Project 4: Job Scheduler

The goals of this project are:
  • To demonstrate mastery of process and thread management.
  • To practice working with synchronized data structures.
  • To gain experience with asynchronous job scheduling.
  • Overview

    Consider what happens when you have a large number of jobs to accomplish, but you cannot simply run them all at once simultaneously: downloading lots of large files, sending models to a 3D-printer, rendering lots of frames for a movie, processing credit card payments, etc.

    To manage a large amount of work, you need a job scheduler which will accept job submissions and put them in order. In the background, the scheduler will select a job to run, and start it. When it completes, the result is recorded and the next job started. At any point, you should be able to list the status of all jobs, and obtain the output of those that have finished.

    User Interface

    Your program should be called jobsched. When started, print out a prompt and wait for input from the user. The available commands should be:

    submit <command>
    wait <jobid>
    remove <jobid>
    njobs <n>

    The submit command defines a new job and the Unix command that should be run when the job is scheduled. It should return immediately and display a unique integer job ID generated internally by your program. (Just start at one and count up.) The job will then run in the background when selected by the scheduler.

    The status command lists all of the jobs currently known, giving the job id, current state (waiting, running, or done), the process id, the exit status of the job (if done) and the Unix command of the job, in a format like this:

    10    323  DONE  0    fractal -o output.bmp
    11    391  DONE  1    curl
    12    480  RUN   -    lpr myreport.pdf
    13    485  RUN   -    cp -r somebigfile /tmp
    14    -    WAIT  -    make test

    The wait command takes a jobid and pauses until that job is done executing. When the job is complete, it should display the job ID and command, and then display the standard output generated by the job. (If the job was already complete, or wait is called multiple times, it should just display the relevant information right away.)

    The remove command takes a jobid and then removes it from the queue, also deleting any stored output of the job. However, it should only do this if the job is in the WAIT or DONE states. If the job is currently running, this command should display a suitable error, and refuse to remove the job.

    The njobs command indicates how many jobs the scheduler may run at once, which should be one by default.

    The drain command should wait until all jobs in the queue are in the DONE state.

    The quit command should immediately exit the program, regardless of any jobs in the queue. (If end-of-file is detected on the input, the program should quit in the same way.)

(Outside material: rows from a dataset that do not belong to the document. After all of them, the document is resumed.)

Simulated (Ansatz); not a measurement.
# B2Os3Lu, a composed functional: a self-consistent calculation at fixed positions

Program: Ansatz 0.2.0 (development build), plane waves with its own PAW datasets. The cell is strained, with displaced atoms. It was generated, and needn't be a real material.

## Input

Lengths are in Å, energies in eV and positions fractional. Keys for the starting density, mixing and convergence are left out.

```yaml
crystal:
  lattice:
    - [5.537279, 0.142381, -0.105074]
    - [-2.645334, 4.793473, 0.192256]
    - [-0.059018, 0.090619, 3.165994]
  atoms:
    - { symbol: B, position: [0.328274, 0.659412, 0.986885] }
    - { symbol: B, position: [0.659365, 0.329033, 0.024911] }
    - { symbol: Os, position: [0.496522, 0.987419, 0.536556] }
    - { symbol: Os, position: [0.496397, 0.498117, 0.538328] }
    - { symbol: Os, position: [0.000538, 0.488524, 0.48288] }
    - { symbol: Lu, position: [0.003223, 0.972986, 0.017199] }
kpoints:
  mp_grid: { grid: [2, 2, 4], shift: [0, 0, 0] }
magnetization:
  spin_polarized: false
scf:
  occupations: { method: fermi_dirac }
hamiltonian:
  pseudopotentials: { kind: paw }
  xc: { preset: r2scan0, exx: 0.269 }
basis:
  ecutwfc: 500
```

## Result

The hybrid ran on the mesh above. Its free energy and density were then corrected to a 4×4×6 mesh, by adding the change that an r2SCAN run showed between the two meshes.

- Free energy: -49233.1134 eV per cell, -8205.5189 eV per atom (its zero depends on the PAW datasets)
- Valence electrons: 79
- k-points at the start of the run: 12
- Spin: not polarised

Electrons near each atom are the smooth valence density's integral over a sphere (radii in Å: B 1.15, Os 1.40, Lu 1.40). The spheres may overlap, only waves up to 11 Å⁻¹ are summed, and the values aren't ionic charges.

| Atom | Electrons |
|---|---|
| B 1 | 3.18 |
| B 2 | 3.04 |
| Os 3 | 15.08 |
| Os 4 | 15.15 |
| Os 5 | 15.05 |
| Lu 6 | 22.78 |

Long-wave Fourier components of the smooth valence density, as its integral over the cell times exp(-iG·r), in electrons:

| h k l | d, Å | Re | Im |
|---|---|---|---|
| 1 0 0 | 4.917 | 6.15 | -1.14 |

    The help command should display the available commands in a helpful manner.

    Implementation Advice

    This project will bring together a variety of concepts that you have studied so far: process management, thread management, synchronization, and scheduling. We aren't going to talk through every little function you should use; you will need to review prior material and look up documentation as needed.

    Here is the basic architecture you should use:

    The program should consists of two threads: a main thread and a scheduler thread which interact through a common job queue. The main thread interacts with the user by reading commands, submitting jobs to the queue, displaying status, and so forth. To remain responsive, the main thread should not do any of the real work. Instead, the scheduler thread works in the background by selecting jobs out of the job queue, carrying out the commands, and then updating the job records as events occur.

    The tricky part of this assignment is the job queue itself. The job queue should be implemented as a monitor as discussed in class: a data structure that is protected by a mutex and one or more condition variable(s). The job queue should only be accessed by functions that take care to use the mutex for mutual exclusion and the condition variable(s) to sleep and wakeup.

    Generally speaking, the main thread should remain responsive to the user by only performing quick actions on the job queue. The user ought to be able to see immediate response to all commands, except those that specifically wait for a job to complete.

    To avoid confusing the user with mixed output, the running jobs should not display any output to the console. Instead, the standard output of each job should be redirected to a file, something like output.N where N is the jobid of the job. Only when the user enters wait N should the output of the job be displayed to the screen, by reading it back from the file.


    Test your scheduler carefully by using it to run a variety of jobs, both short and long. Think critically about unexpected events, such as improper input from the user, errors returned from the operating system, exhaustion of resources, and so forth. Whenever such an event occurs, you must display a brilliant explanatory error message, and (if possible) continue operation of the program.

    A particularly helpful way to test is to create small input files that contain a sequence of operations, for example:

    submit ls -l
    wait 1
    remove 1
    Then, just run your scheduler with input redirected from that file: ./jobsched < test.txt

    Turning In

    Please review the general instructions for assignments.

    Turn in all of your source code and a Makefile that builds jobsched when the user types make, and cleans up all intermediate files on make clean.

    This assignment is due at 11:59PM on Friday, March 27th. If you have unusual circumstances that would prevent you from meeting that deadline, please contact Prof. Thain.

    Your dropbox is mounted on the student machines at this location:

    To submit your files, make a directory called project4 in your dropbox, and copy your files there.


    Your grade will be based on:
  • Correct implementation of each of the interactive commands.
  • Correct behavior of the background job scheduler.
  • Correct synchronization between multiple threads in the job queue.
  • Good coding style, including clear formatting, sensible variable names, and useful comments.